When your son is an army cadet, it’s helpful to know the probable location of the foreign field that his remains may one day make forever England.
Going by today’s UK media, the faces on the daisies he could be pushing up in few years’ time will be turned to an African sky.
The BBC, FT and Telegraph all ran variants of the same headline: “War against al-Qaeda in Africa could last decades”. The Times has “New front opens in war against al-Qaeda”.
They mean war as in boots-on-the-ground embroilment. Bases in poor, dusty countries. Body bags at Brize Norton. A formal declaration? Not required. All it takes these days are unanimous headlines advertising the next venue for the war on terror.
Standards of provocation
How things have changed since 1967, when an unprovoked attack by foreign jets and torpedo boats on a lightly-armed US Navy research vessel killed 34 of its crew and wounded 171 others. To this day, there is strong suspicion that the incident was an attempt to drag the US into someone else’s conflict by cynically murdering an entire ship’s complement of Americans in international waters.
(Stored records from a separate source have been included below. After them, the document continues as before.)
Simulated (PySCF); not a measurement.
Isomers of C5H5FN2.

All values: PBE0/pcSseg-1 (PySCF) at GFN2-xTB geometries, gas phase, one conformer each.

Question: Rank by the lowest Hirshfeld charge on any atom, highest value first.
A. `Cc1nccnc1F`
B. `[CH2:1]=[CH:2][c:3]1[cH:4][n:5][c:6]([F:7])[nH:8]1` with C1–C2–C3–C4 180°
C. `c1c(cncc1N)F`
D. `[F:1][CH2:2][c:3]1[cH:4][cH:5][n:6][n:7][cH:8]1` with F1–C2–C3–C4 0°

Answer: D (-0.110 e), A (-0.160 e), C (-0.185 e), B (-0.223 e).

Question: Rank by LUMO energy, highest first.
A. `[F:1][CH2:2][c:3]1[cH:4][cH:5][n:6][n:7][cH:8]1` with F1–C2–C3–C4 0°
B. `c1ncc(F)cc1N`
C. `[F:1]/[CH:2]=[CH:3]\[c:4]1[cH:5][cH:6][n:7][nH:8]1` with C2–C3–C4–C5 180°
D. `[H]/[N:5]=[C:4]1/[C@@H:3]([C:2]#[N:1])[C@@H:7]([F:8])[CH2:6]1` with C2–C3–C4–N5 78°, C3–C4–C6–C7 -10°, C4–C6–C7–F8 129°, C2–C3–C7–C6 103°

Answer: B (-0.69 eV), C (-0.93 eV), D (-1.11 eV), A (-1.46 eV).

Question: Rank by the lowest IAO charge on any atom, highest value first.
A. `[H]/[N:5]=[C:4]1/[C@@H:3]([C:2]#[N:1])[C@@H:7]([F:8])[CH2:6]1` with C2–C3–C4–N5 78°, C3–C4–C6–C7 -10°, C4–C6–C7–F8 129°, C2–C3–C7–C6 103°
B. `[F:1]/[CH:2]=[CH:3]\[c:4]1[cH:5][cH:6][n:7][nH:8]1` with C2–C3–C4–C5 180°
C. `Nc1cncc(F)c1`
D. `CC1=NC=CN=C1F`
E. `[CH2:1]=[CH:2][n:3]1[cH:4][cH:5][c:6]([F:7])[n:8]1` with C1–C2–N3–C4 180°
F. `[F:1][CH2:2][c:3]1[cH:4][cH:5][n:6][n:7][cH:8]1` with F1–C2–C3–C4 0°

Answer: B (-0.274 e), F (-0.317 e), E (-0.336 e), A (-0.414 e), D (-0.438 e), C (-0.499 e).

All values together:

Or again 20 years later, when 37 American sailors were killed by an Iraqi fighter that fired a missile at the USS Stark for no apparent reason during the Iran-Iraq war.
The first incident was settled with a quick apology by Israel and payment of modest compensation. The Navy relieved the Stark‘s captain and two officers of their posts over the second.
Two deliberate attacks by sovereign military forces on US naval assets, then, and death tolls commensurate with this weekend’s Algerian raid, but no retaliation. Certainly no instant declaration of war on half a continent.
Lowered barriers
But since the launch of the war on terror, the entry barriers to full-scale anti-insurgency operations (henceforth known as ‘war’) have been massively lowered. When every Western workers’ compound in every energy or water facility on the face of planet is a potential causus belli, then the ‘good guys’ in the war on terror have effectively stuck a placard on their backside reading “Provoke me”.
So if dragging Europe and America into another post-9-11 sinkhole is what the group or groups behind the attack on the Algerian gas plant had in mind, they appear to be succeeding. And at a fraction of the cost and complexity of the Twin Towers operation.
Why Britain and France have bundled so obligingly into the frame is anyone’s guess. But we seem to be heading for another long war in a vastly bigger and more dangerous theatre than Iraq or Afghanistan. And we’ve announced it as casually as a junior rugby club putting up next season’s fixture list.